We could use your help. If you are interesting in contributing then please join us on our Gitter development channel.
Here are some idea of how you can contribute
Test – help us test new candidate releases before they are released
Debug – check bug reports, create tests to highlight problems
Develop – add your Python developer skills to the mix
Document – help make our docs readable, useful and complete
Below we give you more detail on these:
Before we release new versions of the Toolkit we need people to check that they still work correctly. If you are a frequent user you might want to start using the release candidate on your current work and report any errors before we release them.
Compile and install the software to see if we have any platform issues:
Check for any files that are missing, tools that were not installed, etc.
Run unit tests to see if there are any issues. Please report any failures.
Finally, simply work with the software. Checking all your current usage patterns and report problems.
Make sure your familiar with the bug reporting guidelines.

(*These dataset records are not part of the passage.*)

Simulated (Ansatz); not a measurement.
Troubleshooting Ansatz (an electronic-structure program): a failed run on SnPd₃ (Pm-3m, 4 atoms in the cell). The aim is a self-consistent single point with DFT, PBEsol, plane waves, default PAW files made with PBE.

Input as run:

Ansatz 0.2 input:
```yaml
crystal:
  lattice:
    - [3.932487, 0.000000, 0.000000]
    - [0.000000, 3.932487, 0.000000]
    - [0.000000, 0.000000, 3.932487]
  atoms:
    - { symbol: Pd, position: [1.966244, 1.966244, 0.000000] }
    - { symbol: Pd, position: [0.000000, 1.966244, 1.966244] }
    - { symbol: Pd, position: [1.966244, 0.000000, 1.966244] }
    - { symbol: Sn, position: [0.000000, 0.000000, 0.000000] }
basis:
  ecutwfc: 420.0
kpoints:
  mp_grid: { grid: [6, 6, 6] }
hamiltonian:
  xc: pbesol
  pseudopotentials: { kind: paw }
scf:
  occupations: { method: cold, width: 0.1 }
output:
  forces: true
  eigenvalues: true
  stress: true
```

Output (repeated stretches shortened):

Create a login for yourself at https://github.com
Then choose an issue
Now you need to try and validate the bug. Your aim is to confirm that the bug is either fixed, is invalid or still exists.
If its fixed please close the bug and give details of how when it was fixed or what version you used to validate it as corrected.
If you find that the bug reporter has made the incorrect assumptions or their suggestion cannot work. Then mark the bug as invalid and give reasons why.
The last case, an existing bug is the most interesting. Check through the bug and do the following:
Fix up the summary to make it clear what the bug is
Create new bugs for separate issues
Set severity level and classifications correctly
Add examples to reproduce the bug, or make the supplied files simpler
If you can identify the bug but not fix it then explain what needs fixing
Move on to the next bug
Don’t ignore this area if you feel like you are not a hotshot coder!
You will need some Python skills, this is a great way to learn.
Here are some ideas to get you going:
Write a test to expose some bug
Try to fix the actual code to fix your bug
Add a small piece of functionality that helps you
Document the methods in especially the base class and derived classes
Add a format type and converters
Add more features to help our formats conform to the standards
You will definitely need to be on the Development channel
Now is the time to familiarise yourself with the developers guide.
This is the easy one. Login to the wiki and start!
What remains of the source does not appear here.